This is the fourth in a series of answer posts to reader-submitted questions. Many of these questions and answers were incorporated into the revised edition of the Learn to Cook book.

How to Cook Dried Beans

To cook beans from scratch, the first step is to sort the beans. If you usually skip that step, take heed, children, for I too was once of the mind that a quick look-over would suffice until the woeful day when I chomped into my chalupa and found a rock.

  • Put 2 cups of dry beans (any variety) in a colander and look through them…really look at them. Pull out any funky looking beans or anything that is not, in fact, a bean. Then rinse them and put them in a big ass pot.
  • Now you have two options: To soak or not to soak. Soaking may remove some of the gaseous qualities of legumes (though it’s really a very tiny percent, like 1%) but it also requires forethought. With deeply pigmented beans such as black or kidney, it also drains away their color. Do not soak lentils. I usually don’t soak any beans, but here are the two methods:

To soak:

Cover the beans in the big ass pot with 3″ of water. Cover and leave to soak at room temperature 8 hours or over night. Drain and put in enough fresh water to cover by  2 inches. Put the lid on the pot, leaving a crack open. Bring to boil over high heat, then reduce heat to a simmer and cook, partially covered, 1 – 2 hours depending on the bean, until they are softened enough that one can be easily mashed between your thumb and finger.

To cook directly:

Cover the beans in the big ass pot with 4″ of water and bring to boil over high heat. Crack the lid to let keep from boiling over. Reduce to medium and cook at a strong simmer for 1 1/2 – 3 hours, adding hot water as necessary to keep the beans covered, until they are softened enough that one can be easily mashed between your thumb and finger. (This is the method you’ll want to use for lentils and dried split peas, both of which are quick-cooking and will only need boiling for an hour or less.)

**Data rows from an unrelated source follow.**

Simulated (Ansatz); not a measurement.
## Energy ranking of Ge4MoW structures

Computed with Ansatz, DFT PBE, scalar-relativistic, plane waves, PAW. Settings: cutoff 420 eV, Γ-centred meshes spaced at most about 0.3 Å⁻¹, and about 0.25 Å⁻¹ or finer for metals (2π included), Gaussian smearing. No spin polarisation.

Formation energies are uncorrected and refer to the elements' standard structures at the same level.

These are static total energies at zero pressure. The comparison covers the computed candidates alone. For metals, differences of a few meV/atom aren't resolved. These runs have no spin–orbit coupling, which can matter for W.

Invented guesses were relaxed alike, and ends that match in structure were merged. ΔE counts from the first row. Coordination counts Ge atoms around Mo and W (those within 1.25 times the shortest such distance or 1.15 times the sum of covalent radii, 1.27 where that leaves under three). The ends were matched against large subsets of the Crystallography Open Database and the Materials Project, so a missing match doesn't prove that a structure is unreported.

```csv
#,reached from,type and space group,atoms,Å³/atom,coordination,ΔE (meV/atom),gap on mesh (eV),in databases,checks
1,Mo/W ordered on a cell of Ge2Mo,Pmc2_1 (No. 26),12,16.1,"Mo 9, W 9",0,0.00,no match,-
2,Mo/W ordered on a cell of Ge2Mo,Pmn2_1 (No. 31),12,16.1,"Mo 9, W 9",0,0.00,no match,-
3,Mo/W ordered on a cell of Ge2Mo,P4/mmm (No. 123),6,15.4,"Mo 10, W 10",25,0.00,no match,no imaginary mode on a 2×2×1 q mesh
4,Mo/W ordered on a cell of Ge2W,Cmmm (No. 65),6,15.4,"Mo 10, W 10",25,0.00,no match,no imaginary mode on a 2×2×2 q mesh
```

Seasoning ideas for various types of beans:

With either method, you can add salt and non-acidic seasoning ingredients when you begin cooking.

I almost always add a couple (2-4) whole cloves of peeled garlic to my beans no matter what I plan to do with them. Sometimes I’ll add a bay leaf, too if I’m making something Mexican-style or Cajun-style or just planning on eating them on their own. Chopped onion and jalapeño of course go well with Mexican cookery. Small amounts of diced bacon or ham also add a great umami flavor to beans. I’d say 4 ounces of salted meat per pound of beans is a good place to start. Diced celery or carrots or a few sprigs of thyme also add flavor, especially to Cajun or French recipes.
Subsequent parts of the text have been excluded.